Management consulting firm AT Kearney has announced that it has achieved carbon neutrality across its worldwide operations. In so doing it says that it is ‘fulfilling its first-in-the-industry 2007 pledge to be carbon neutral in 2010’.
For those who don’t know, AT Kearney has a long history but spent 10 years as part of EDS before a management buyout in 2006, just two years before EDS itself fell to HP. The company now has 1,700 consultants in 54 offices in 37 countries.
AT Kearney explains that it’s approach to carbon neutrality is built on four planks:
• measuring its carbon footprint
• instigating greener practices in offices
• implementing new models for client-service delivery
• investing in climate-protecting projects, i.e. offsets.

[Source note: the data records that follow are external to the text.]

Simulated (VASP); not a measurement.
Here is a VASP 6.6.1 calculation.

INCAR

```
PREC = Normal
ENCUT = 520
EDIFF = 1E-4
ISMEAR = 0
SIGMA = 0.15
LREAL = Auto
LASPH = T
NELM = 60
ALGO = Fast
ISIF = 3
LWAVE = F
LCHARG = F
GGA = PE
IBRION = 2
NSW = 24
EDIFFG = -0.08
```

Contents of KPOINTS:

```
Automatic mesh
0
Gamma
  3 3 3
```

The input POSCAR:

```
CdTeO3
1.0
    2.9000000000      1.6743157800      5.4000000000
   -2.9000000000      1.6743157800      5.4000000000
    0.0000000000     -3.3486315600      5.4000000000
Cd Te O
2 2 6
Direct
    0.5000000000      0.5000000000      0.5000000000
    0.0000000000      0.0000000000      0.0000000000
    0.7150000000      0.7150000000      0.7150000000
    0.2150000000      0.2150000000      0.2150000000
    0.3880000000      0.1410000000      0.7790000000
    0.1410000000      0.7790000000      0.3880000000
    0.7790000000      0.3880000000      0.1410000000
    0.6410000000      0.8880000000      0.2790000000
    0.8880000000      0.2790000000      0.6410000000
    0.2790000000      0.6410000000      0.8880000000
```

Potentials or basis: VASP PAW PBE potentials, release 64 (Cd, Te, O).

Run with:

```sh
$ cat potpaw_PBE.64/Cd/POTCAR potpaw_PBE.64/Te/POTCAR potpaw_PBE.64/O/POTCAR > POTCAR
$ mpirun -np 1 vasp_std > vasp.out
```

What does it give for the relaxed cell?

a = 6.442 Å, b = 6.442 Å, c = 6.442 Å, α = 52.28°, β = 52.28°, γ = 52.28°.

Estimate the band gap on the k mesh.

The firm points out that since it established its baseline metrics in 2007 it achieved a 5% reduction in emissions in 2008, a 14% reduction in 2009, and is aspiring to a 20% reduction in 2010.
The company has clearly made efforts to reduce emissions, but how carbon neutrality has been achieved deserves closer examination.
By my calculations the expectation is that by the end of 2010 emissions will be down by about a third on 2007 levels. But lets put this in context. The Kyoto protocol looked to developed nations to reduce emissions by around 8% by 2012 on 1990 levels. The UK and Europe are now also looking to reduce emissions by around 30% by 2020, based on 1990 figures.
In AT Kearney’s case more than 80% of emissions come from travel. That’s not likely to have changed much over the years and the extent of travel will be closely related to revenue. A quick search suggests that the company’s revenue in 2007 was about four times what it was in 1990. So the 35% reduction on 2007 means emissions are probably still 2-3 times higher than they were in 1990.
In AT Kearney’s case, becoming carbon neutral is primarily achieved by the purchasing of offsets. The firm talks of ‘climate-protecting projects meeting the highest international quality standards’. I’m sure they are, but not all offsets are achieving the savings they are intended to, there is a limited number of quality offset schemes to go round and they’re not the solution for addressing emissions in the economy as a whole.
The real emphasis needs to be on reducing emissions internally. AT Kearney points to travel as the main cause, but talks about its sophisticated tools for calculating emissions from travel, not about the use of alternatives, such as videoconferencing and teleconferencing, to reduce them. Cutting down on travel is a controversial issue in the consulting industry, but it will be necessary part of reducing emissions in the longer term.
Of course AT Kearney is not alone. Many consultancy organisations are having to address their emissions, a lot of them in the IT sector. The saving grace is that, as AT Kearney puts it; “The firm’s carbon neutrality is part of a broader initiative designed to deliver sustainable, environmentally sound results to A.T. Kearney’s global client base”. In a nutshell, consultancies need to be leading by example. But where they make most impact is probably in the advice they give to a broad base of corporate clients.